U.S. SECURITIES AND EXCHANGE COMMISSION
Litigation Release No. 22946 / March 19, 2014
Securities and Exchange Commission v. David J. Cancian, Civil Action No. 1:14-cv-11007 (District of Massachusetts, Complaint filed March 19, 2014)
SEC Charges Massachusetts Resident with Insider Trading
The Securities and Exchange Commission today charged David J. Cancian of Lexington, Massachusetts, with insider trading ahead of an April 5, 2011 announcement by Massachusetts-based American Superconductor Corporation that caused the company's stock price to tumble 42%. Cancian made profits and avoided losses of over $46,000. Cancian has agreed to pay a total of $97,843 in disgorgement of ill-gotten gains, prejudgment interest, and a civil penalty to settle the insider trading charges.

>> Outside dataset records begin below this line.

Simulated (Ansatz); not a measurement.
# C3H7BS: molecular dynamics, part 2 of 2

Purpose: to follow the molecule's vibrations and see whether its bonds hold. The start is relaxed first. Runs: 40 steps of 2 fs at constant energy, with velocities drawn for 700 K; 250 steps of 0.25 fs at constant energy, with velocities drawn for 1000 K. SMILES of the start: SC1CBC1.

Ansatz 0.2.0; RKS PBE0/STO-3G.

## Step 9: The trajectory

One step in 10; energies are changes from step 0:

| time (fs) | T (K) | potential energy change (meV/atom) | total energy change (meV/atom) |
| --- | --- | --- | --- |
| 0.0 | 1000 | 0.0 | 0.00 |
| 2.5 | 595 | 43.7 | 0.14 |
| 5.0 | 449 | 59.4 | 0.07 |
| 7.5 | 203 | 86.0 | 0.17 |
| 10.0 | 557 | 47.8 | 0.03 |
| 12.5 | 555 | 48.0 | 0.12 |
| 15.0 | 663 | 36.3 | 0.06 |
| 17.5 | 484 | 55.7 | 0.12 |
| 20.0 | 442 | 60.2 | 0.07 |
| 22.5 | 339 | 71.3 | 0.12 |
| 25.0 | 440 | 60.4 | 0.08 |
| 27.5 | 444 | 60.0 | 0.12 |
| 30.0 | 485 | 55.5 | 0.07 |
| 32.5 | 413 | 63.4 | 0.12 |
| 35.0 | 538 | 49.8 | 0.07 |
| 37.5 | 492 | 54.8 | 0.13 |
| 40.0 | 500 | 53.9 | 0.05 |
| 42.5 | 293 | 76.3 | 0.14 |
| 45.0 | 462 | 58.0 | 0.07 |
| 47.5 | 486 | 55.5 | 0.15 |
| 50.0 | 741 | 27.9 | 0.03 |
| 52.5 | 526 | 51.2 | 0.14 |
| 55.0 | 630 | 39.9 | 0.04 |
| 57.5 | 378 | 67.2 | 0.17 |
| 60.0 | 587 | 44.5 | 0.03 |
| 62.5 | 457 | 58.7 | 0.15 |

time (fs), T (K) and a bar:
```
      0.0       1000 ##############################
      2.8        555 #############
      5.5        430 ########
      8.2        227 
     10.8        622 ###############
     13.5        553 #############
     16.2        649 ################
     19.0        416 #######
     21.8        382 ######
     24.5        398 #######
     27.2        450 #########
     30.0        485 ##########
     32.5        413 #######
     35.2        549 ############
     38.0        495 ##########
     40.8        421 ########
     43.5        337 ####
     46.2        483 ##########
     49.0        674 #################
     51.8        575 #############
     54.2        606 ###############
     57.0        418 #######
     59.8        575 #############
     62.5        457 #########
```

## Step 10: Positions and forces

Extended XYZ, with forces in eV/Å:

According to the SEC's complaint, filed in federal district court in Boston, Cancian, while having drinks on April 1, 2011 with a friend who was a senior executive at the company, learned that American Superconductor's stock price was likely to drop. The next trading day, April 4, 2011, Cancian sold the majority of American Superconductor stock he owned and sold "covered call options" to offset losses on the stock he continued to hold. On April 5, 2011, after the close of trading, American Superconductor announced that its financial results for its fourth quarter and fiscal year ended March 31, 2011 would be lower than expected due to a deteriorating relationship with its primary customer, Sinovel Wind Group Co., Ltd., of China. American Superconductor's stock price plummeted 42% the next day. As a result of Cancian's trading ahead of the company's announcement of negative news, he made profits and avoided losses of $46,930.
Cancian has agreed to settle this case, without admitting or denying the allegations in the SEC's complaint, by consenting to a judgment enjoining him from future violations of Section 10(b) of the Securities Exchange Act of 1934 and Rule 10b-5 thereunder, and ordering him to pay disgorgement of $46,930 (representing his ill-gotten gains) plus prejudgment interest of $3,983 and a civil penalty of $46,930.The SEC's investigation was conducted by Asita Obeyesekere, Michael Foster, and Kevin Kelcourse in the SEC's Boston Regional Office. The Commission acknowledges the assistance of the Options Regulatory Surveillance Authority and the Financial Industry Regulatory Authority in this matter. The SEC's investigation is ongoing.